IRA / 401K

What is an ‘Individual Retirement Account – IRA’

An individual retirement account is an investing tool individuals use to earn and earmark funds for retirement savings. There are several types of IRAs as of 2018: traditional IRAs, Roth IRAs, SIMPLE IRAs and SEP IRAs. Sometimes referred to as individual retirement arrangements, IRAs can consist of a range of financial products such as stocks, bonds or mutual funds.

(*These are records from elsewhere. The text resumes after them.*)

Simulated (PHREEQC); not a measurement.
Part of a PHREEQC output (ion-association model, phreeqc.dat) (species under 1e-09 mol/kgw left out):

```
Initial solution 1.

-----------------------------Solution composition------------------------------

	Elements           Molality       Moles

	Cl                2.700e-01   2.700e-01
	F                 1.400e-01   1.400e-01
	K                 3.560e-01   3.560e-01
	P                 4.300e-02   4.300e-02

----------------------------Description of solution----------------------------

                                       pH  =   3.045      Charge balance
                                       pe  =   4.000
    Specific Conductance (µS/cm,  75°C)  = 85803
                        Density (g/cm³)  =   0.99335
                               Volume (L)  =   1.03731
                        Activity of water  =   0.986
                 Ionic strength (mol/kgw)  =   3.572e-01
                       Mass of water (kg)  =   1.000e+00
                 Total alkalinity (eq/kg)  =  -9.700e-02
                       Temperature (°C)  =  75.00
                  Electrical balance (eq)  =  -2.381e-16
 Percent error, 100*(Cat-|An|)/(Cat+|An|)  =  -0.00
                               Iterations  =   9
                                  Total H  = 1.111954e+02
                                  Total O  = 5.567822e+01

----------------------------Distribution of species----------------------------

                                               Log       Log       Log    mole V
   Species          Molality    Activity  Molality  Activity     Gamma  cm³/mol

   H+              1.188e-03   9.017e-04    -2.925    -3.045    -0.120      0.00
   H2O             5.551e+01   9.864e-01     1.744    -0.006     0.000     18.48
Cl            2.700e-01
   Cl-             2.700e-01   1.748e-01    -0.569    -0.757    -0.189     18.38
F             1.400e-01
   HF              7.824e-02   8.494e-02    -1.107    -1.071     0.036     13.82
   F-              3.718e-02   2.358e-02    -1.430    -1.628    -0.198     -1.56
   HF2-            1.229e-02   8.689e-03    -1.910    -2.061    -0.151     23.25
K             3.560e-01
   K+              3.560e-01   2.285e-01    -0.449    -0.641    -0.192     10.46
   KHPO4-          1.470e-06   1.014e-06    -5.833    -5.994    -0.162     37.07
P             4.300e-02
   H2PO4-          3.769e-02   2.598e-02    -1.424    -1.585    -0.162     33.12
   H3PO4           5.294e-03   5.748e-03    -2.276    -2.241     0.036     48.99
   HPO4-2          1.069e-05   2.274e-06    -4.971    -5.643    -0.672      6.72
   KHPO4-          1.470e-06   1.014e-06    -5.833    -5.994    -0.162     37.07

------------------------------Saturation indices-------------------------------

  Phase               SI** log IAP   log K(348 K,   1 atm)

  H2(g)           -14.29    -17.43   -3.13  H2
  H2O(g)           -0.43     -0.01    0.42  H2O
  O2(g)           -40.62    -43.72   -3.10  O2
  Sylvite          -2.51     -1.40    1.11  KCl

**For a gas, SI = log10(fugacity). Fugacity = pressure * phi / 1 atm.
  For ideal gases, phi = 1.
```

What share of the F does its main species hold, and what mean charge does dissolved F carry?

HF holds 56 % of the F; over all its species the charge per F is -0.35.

Roth IRA Conversion Review

If you have existing retirement assets in a traditional IRA, you may want to consider converting those assets to a Roth IRA. Possible benefits of converting include tax-free distributions at retirement, no required minimum distributions at age 70 ½, and leaving income tax-free assets to your heirs in the event of your death.
While Roth conversions are not subject to early distribution penalties, they are subject to income tax.
Any earnings distributed prior to age 59 1/2 would be subject to penalty and tax.
Your tax-free potential is maximized if you pay the taxes from your current income or personal savings, not your IRA. Make sure you have the cash to pay the taxes required to convert to a Roth IRA.
Assets converted to a Roth IRA must be invested for at least five years before taking distributions or a significant income tax penalty may apply.
For tax years starting in 2010, the $100,000 modified AGI limit for conversions to Roth IRAs is eliminated and married tax payers filing a separate return can now convert amounts to a Roth IRA.

What is a ‘401(k) Plan’

A 401(k) plan is a qualified employer-sponsored retirement plan that eligible employees may make salary-deferral contributions to on a post-tax and/or pretax basis. Employers offering a 401(k) plan may make matching or non-elective contributions to the plan on behalf of eligible employees and may also add a profit-sharing feature to the plan. Earnings in a 401(k) plan accrue on a tax-deferred basis.

How It Works

Employee 401k contributions are automatically deducted from their paycheck each pay period. This money is taken out before the employees’ paycheck is taxed. The contributions are invested at the employees’ direction into one or more funds provided in the plan. Employers often “match” employee contributions, but are not required to do so. While the investments grow in the employees’ 401k account, they do not pay any taxes on it.

FAQs

What are the differences between a 401K and an IRA?

Traditional IRAs, Roth IRAs and 401(k) plans are effective ways to save for retirement. They do have some differences though, so which one you should use for retirement depends on your situation.
When employers want to give employees a way to save for retirement, they may offer a 401(k), a retirement plan outlined in IRS tax code section 401(k). They may also offer employees a SEP IRA or, if the company has fewer than 101 employees, a SIMPLE IRA. Individuals can open a Roth or traditional IRA separately from an employer, but a 401(k) can only be obtained when offered by an employer. For those who are self-employed, as the owner of the company, they can offer themselves a 401(k) plan.

Do 401k contributions reduce AGI and/or MAGI?

Traditional 401(k) contributions effectively reduce both adjusted gross income (AGI) and modified adjusted gross income (MAGI). Participants are able to defer a portion of their salaries and claim tax deductions for that year. A Roth 401(k), similarly to a Roth IRA, is funded through after-tax dollars and offers no immediate tax deduction.

Is my IRA or Roth IRA FDIC-Insured?

The Federal Deposit Insurance Corporation, or FDIC, is a government-run agency that provides protection against losses if a bank or savings and loan association fails. Created in 1933, the FDIC’s original mission was to offer peace of mind to banking customers after the financial disaster and crash of the stock market that took place in 1929.
While the coverage itself has changed over time, the FDIC has remained true to its initial objective in keeping banking customers safe from losing money in deposit accounts, up to $250,000 per account in most cases today. As of 2018, the FDIC covers customer deposits held at FDIC-insured banks or savings and loan associations, including assets held in savings, checking, money market, certificates of deposit and IRA accounts. However, not all traditional IRA or Roth IRA accounts are treated in the same manner under FDIC protection.